Future of Cloud (IV)
Interview with Pete Grillo, CEO, Iterasi
Web 2.0 was the “Web as a Platform”, as John Batelle and Tim O'Reilly aptly put it in their 2004 conference. But the transition from traditional computing platforms to the Cloud concept has been unlikely more difficult than the transition from Web 1.0 to Web 2.0. Part of the problem was just exactly that mindset of Web 2.0 and its business models. Portland, OR, based Iterasi is a web archiving and online media monitoring company that blurred the boundaries between Web 2.0 and Cloud in many ways.
DMR: Pete, I’ve been following Iterasi for over two years now. Can you tell us what has changed since you started?
Pete Grillo: When we started the company two and a half years ago it was a different world. It was the world of Web 2.0. We were backed by investors and so we were in the middle of what’s trendy, and trends change and you have to be aware of that as a CEO. The Web 2.0 model was “You give it away and then you data mine it for some value.”.

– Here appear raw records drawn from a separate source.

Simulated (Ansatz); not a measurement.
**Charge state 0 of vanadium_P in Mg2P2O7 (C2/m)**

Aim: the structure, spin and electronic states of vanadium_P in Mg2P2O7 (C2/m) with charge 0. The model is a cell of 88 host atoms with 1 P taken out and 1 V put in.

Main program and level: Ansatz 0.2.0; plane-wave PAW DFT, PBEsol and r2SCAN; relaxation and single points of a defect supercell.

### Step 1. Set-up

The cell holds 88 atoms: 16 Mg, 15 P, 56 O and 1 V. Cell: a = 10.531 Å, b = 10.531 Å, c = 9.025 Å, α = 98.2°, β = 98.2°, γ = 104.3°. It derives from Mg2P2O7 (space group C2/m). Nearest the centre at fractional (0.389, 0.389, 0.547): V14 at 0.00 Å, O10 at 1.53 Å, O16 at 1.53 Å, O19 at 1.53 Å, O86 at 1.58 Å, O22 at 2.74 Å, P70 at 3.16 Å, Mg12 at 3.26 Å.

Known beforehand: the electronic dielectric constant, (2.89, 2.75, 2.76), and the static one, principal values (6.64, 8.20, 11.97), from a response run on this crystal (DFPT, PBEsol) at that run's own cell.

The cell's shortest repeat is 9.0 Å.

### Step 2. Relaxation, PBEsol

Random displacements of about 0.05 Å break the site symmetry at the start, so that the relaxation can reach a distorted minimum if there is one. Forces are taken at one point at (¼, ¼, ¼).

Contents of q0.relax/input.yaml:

Our line of business is archiving. We’re archiving web pages. The initial business models that we were most exciting about were based on “If I have an idea of what people are archiving – which is sort of like bookmarking on steroids – then there’s all kinds of great information I can gather.” Let me explain that. So there’s always impressions. There’s been impressions since day one: “What websites are people seeing?” But if you’re asking “What websites are people archiving?” then those are a sort of filtering of the most valuable sites people are seeing. So if you thought of every 100 pages you say in a given period of time: if you only archived one, is that good news or bad news? Well it’s good news for us because we have the top one percent interesting articles that you’ve seen. And so there’s really interesting information: Who are those authors? What are those properties? And again: what ads are appearing there?
So: brilliant model. I get all excited about it. You reacted positively to it, too. It seems to make tons of sense. But it really didn’t happen. I think there’s a bunch of factors why Web 2.0 didn’t take off. I think one of them is there’s just too much of it. There is so much available for free. How do you get on to that user’s desktop? How do you get their mind share?